Waldek Hebisch wrote:
Further, accessing memory with different sizes can happen in a lot of different ways (e.g. someone typecasts one array type to another, one record type into another, or even simply a variant record with two or more overlapping array fields).
The latter is explicitly forbidden in ISO Pascal. The fact that some compilers (including GPC, ATM) don't check for such errors may be considered a bug (or omission) rather than a feature ...
IME, almost all cases of such type-casting are either to or from an unstructured block of memory (untyped pointer, array of Byte, etc.). AFAIK, C's aliasing rules explicitly allow for such cases (i.e., casting to "[unsigned] char *" in C terms).
But AFAIK aliasing optimizations have significant effect (10-20% on SPEC), so I want to turn them on. Yes, I will need special code to avoid mis-optimizing casts (or declare them illegal, like C folks did).

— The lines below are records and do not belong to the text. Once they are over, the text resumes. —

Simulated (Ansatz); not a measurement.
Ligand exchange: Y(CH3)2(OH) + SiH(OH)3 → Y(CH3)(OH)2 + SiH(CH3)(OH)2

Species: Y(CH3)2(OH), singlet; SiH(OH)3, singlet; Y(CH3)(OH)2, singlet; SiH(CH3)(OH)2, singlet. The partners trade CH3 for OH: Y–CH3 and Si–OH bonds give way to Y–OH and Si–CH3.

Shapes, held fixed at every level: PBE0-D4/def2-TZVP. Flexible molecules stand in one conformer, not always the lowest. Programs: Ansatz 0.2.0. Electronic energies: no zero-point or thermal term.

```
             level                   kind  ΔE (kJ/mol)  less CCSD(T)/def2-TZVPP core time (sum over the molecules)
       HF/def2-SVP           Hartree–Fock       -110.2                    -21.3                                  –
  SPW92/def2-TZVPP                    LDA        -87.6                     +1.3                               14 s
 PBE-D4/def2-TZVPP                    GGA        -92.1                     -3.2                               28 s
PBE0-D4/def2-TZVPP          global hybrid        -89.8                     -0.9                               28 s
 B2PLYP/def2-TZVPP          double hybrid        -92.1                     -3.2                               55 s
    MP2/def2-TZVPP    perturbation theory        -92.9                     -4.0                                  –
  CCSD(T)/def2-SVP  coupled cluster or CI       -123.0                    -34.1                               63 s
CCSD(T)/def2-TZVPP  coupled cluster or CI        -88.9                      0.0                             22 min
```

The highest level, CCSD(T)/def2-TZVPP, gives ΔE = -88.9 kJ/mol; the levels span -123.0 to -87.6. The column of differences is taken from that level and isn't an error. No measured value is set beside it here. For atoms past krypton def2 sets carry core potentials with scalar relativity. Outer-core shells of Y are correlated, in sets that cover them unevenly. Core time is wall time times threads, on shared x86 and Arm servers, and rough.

I also think such optimizations can be worth adding some special code. Perhaps we could make an option to turn strict aliasing on (probably with a special case for "unstructured" memory, as above, which the backend may already do automatically, because of C), so programmers could use it and care about their special cases (if any) explicitly. Of course, we'd have to check the RTS etc. for such special cases (which are more likely to be there than in average code), so we probably can't just turn it on now.
Well, the current scheme [half-word acccess] was introduced many years ago. I do not say that the goals were attained. I am just trying to reconstruct the rationale.
It was even before I started working on GPC, so that's also just AFAIK, but I think it was intended just as a temporary Q&D solution (obviously not taking into account element sizes) until the backend would support packed arrays like it does packed records. This hasn't happened (and it seems it never will, or do you have other information, Waldek?), so we still have the Q&D way.
Yes. However when packing 63 bit elements on 32 bit machine (or 127 bit elements on 64 bit machine) using two acceses causes trouble -- gpc implementation would need quadruple precision shifts.
I think it could also be done with rotations, but it would probably require a bit of code ...
I do not know if I really want to bit-pack subranges bigger then word size. But currently gpc packs them (the results are bogus...).
Depending on the implementation ultimately chosen, it might not be worth it, indeed. Though we could pack some "harmless" types (I remember someone once requiring about 24 bit packed types, for reasons of range vs. memory, and these types currently work), and we should probably warn about types we don't pack despite an explicit "packed" ...
Jonas Maebe wrote:
On 10 Sep 2006, at 13:11, CBFalconer wrote:
I don't understand why there is a problem. Packed array components are not directly accessible in any case, they have to be processed through the standard procedures pack and unpack anyhow.
Packed array components are directly accessible by indexing the packed array like a regular array (at least in both GPC and FPC). And I think it's even required for ISO Pascal since otherwise you would not be able to access the individual characters of a string by indexing strings, as I understand it (since their contents consists of a packed array of char).
That's right. ISO defines Pack and Unpack, but it's a misconception that packed arrays can be accessed only through these routines. There are a few restrictions, such as quoted below, but direct access in general is not forbidden.
: 6.7.3.3 Variable parameters : : [...] An actual variable parameter shall not denote a component of a : variable where that variable possesses a type that is designated : packed. [...] : : 6.7.3.7.3 Variable conformant arrays : : [...] An actualĂ‚Âparameter shall not denote a component of a variable : where that variable possesses a type that is designated packed.